U.S. President-elect Donald Trump on Thursday announced Peter Navarro to lead a new White House office called the National Trade Council (NTC) responsible for overseeing U.S. trade and industrial policy. Trump’s latest move is another troubling sign that America will take a more assertive foreign policy approach in the face of increasing U.S. decline and impotence relative to China and other emerging powers reshaping the international system.
The Trump Transition Team describes Navarro as a visionary economist who will develop trade policies that shrink the U.S. trade deficit, expand U.S. growth, and help stop the exodus of jobs from U.S. shores. But Navarro is also a strident China critic.
Navarro views China as the greatest long-term threat to the West. His view dovetails with others in Trump’s inner circle, such as Trump advisor Michael Pillsbury. Pillsbury authored the book, “The Hundred-Year Marathon,” an alarmist work that argues Beijing is secretly plotting to take over the world. Fu Ying, Foreign Affairs Committee Chairperson of the National People’s Congress, has described Pillsbury’s book as “nonsense,” according to an article by Foreign Policy.
In his book The Coming China Wars, Navarro argues that the U.S. needs to “aggressively and comprehensively address the China problem.”
In a 2012 film based on his book Death by China, Navarro described the China-U.S. trade relationship as one of the most urgent problems facing America. He blamed China for the loss of 57,000 American factories and 25 million American jobs. Against a fear-provoking backdrop image that shows a large “Made in China” knife being driven into an American flag, he says, “Help defend America, and protect your family. Don’t buy made in China.” The film has been criticized for hyping up the “China threat.” Neil Genzlinger of The New York Times, for example, described the film as “unabashedly one-sided.”

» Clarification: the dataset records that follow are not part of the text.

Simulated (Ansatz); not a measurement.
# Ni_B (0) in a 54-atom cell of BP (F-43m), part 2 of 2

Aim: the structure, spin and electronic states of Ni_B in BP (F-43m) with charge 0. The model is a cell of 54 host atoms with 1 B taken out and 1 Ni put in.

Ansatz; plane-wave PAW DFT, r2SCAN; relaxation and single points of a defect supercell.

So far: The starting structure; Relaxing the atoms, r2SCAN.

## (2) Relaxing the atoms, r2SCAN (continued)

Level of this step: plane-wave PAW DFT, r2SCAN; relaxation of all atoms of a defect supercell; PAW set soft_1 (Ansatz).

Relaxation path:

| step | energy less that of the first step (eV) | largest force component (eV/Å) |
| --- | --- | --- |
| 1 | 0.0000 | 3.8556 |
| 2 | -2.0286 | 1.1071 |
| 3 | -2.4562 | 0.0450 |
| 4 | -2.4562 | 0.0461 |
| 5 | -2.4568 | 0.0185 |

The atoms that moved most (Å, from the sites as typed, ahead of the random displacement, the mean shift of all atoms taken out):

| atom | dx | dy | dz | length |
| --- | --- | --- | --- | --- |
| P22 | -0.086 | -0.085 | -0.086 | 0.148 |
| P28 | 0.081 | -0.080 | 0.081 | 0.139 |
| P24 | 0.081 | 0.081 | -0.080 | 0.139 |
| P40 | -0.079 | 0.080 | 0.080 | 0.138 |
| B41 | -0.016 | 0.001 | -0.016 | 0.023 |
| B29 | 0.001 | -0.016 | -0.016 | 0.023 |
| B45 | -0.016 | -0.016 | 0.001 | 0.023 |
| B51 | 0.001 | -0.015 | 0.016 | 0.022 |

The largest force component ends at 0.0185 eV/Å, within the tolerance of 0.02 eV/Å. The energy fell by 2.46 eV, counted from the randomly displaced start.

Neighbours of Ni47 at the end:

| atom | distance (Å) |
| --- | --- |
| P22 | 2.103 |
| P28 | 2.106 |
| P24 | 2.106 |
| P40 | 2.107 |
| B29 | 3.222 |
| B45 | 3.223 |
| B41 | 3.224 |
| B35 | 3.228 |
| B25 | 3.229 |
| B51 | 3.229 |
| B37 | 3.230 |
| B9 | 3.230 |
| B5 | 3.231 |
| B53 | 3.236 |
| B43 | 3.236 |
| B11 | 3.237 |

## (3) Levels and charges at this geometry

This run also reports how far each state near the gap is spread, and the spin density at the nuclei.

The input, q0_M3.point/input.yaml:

In 2015, Navarro wrote an article for The National Interest on China’s rise. He blamed America’s singular focus on the war on terrorism for distracting the West from the real issue: “A revisionist Beijing [that] will quietly continue its expansionism in the East.” He views China’s rise as a threat to American power, and believes that America should be free to roam the Asia-Pacific region. “The Asia-Pacific is…home to 50% of the world’s population and likely more than 70% of future economic growth – and therefore a part of the world where America’s economic and strategic future ultimately lays,” he wrote. Future leaders should “never lose sight of this essential truth.”
China has been watching Trump closely. His position on China has been all over the place and remains uncertain, but the trend is disturbing. Trump continues to surround himself with China critics who view China as a threat, and their arguments are often devoid of facts. While the China-U.S. relationship is complex, there are many benefits. It is a mutually beneficial relationship. The opposite of that of course means that it could be mutually destructive too.